Naturally, I do want to encourage people to pick up some technical skills. They’re fun. But I think it’s also really important for the health of the field that DH should develop the same sort of penumbra of affiliation that every other scholarly movement has developed. It needs to be possible to intelligently shoot the breeze about DH even if you don’t “do” it.

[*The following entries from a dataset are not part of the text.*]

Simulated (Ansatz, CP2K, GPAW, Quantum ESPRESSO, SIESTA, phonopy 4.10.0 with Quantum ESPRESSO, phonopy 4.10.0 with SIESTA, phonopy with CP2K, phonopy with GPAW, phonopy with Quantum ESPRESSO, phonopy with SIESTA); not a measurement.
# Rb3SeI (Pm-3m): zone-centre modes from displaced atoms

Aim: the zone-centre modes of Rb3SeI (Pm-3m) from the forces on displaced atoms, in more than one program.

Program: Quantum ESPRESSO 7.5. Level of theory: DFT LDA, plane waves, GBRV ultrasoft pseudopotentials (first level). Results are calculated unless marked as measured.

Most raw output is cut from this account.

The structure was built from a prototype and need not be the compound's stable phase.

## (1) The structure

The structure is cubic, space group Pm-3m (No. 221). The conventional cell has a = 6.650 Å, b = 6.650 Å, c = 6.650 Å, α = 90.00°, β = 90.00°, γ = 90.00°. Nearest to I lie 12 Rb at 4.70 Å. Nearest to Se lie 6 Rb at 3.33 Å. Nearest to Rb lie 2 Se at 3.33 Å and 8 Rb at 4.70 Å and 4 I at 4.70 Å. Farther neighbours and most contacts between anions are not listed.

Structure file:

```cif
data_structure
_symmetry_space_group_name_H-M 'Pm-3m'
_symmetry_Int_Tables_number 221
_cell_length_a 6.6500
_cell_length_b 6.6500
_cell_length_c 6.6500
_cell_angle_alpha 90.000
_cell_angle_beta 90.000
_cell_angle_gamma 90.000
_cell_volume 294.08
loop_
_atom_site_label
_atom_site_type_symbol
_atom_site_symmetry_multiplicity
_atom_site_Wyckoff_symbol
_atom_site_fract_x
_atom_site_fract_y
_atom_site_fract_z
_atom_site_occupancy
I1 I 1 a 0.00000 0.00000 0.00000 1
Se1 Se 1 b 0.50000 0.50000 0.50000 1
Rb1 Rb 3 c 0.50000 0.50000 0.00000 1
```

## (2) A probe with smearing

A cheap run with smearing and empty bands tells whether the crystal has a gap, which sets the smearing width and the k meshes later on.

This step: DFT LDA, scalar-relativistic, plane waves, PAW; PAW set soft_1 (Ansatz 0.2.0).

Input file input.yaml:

There are a lot of ways to develop that kind of familiarity, from reading Matt Gold’s Debates in Digital Humanities, to surfing blogs, to blogging for yourself, to Lisa Spiro’s list of starting places in DH, to following people on Twitter, to thinking about digital pedagogy with NITLE, to affiliation with groups like HASTAC or NINES or 18th Connect. (Please add more suggestions in comments!) Those of us who are working on digital research projects should make it a priority to draw in local collaborators and/or research assistants. Even if grad students don’t have time to develop their own digital research project from the ground up, they can acquire some familiarity with the field. Finally, in my book, informed critique of DH also counts as a way of “doing DH.” When interviewers ask you whether you do DH, the answer can be “yes, and I’m specifically concerned about the field’s failure to address X.”

Bottom line: grad students shouldn’t feel that they’re being asked to assume a position as “digital” or “analog” humanists, any more than they’re being asked to declare themselves “for” or “against” close reading and feminism. DH is not an identity category; it’s a project that your work might engage, indirectly, in a variety of ways.